Swords into plowshares, literally (photo by Noah Toly, 2014)

Given the state of world affairs, I can’t think of anything more appropriate to post than my favorite photo from our recent road trip. During the trip, we stopped by the Chickamauga and Chattanooga National Military Park, the site of some of the US Civil War’s fiercest fighting and a turning point in the war.

The battles played out not just over days or weeks, but over months, as Union and Confederate forces traded losses (yes, that seems the right way to put it) in an effort to control Chattanooga, “The Gateway to the Deep South,” a city of strategic importance because of the convergence of railroads and waterways.

Two decisive battles, one at the Chickamauga Battlefield Site and one at the Lookout Mountain Battlefield Site, bracketed a months-long siege of Union troops that had retreated to the city after losing in their initial confrontations with Confederate troops. The town was apparently decimated by the siege, during which the Union forces eventually resorted to dismantling homes in order to use the lumber for firewood.

Sometime after the fighting was over, a woman found a bayonet in a field, and someone in the Roark family “bent and flattened” the blade to make it into a sugar cane knife, which you can see in the photo. The Roark family beat this “sword” into a “plowshare.” As we consider the unrest and violence around the world, this is a symbol of what we hope for. Let us pray for the day when, like the Roark family, we can beat our swords into plowshares.

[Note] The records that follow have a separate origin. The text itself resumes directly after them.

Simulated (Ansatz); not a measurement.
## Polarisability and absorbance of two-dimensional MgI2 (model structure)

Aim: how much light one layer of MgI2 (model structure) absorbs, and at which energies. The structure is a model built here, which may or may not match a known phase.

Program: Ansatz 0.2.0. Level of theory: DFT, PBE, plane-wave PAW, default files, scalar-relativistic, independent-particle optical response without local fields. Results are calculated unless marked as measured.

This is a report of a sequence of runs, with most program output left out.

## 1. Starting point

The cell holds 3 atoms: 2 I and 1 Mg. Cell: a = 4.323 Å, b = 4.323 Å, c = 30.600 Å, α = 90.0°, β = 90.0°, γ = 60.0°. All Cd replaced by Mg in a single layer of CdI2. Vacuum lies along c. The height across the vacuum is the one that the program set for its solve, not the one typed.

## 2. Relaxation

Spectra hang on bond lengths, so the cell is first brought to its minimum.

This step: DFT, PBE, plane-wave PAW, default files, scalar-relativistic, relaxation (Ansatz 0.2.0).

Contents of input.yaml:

Today this photo symbolizes hope for “the already” amidst so much “not yet:” President Obama’s request to authorize of the use of military force, Kayla Mueller’s sacrifice and violent death, and the murders of Deah Shaddy Barakat, Yusor Mohammad, and Razan Mohammad Abu-Salha.

From now on, I’ll be reblogging this every time there is a mass shooting in the United States.

Northern Arizona University

San Bernardino.

And tragically, this reposting practice can’t keep up with the shootings. I should have realized that from the beginning.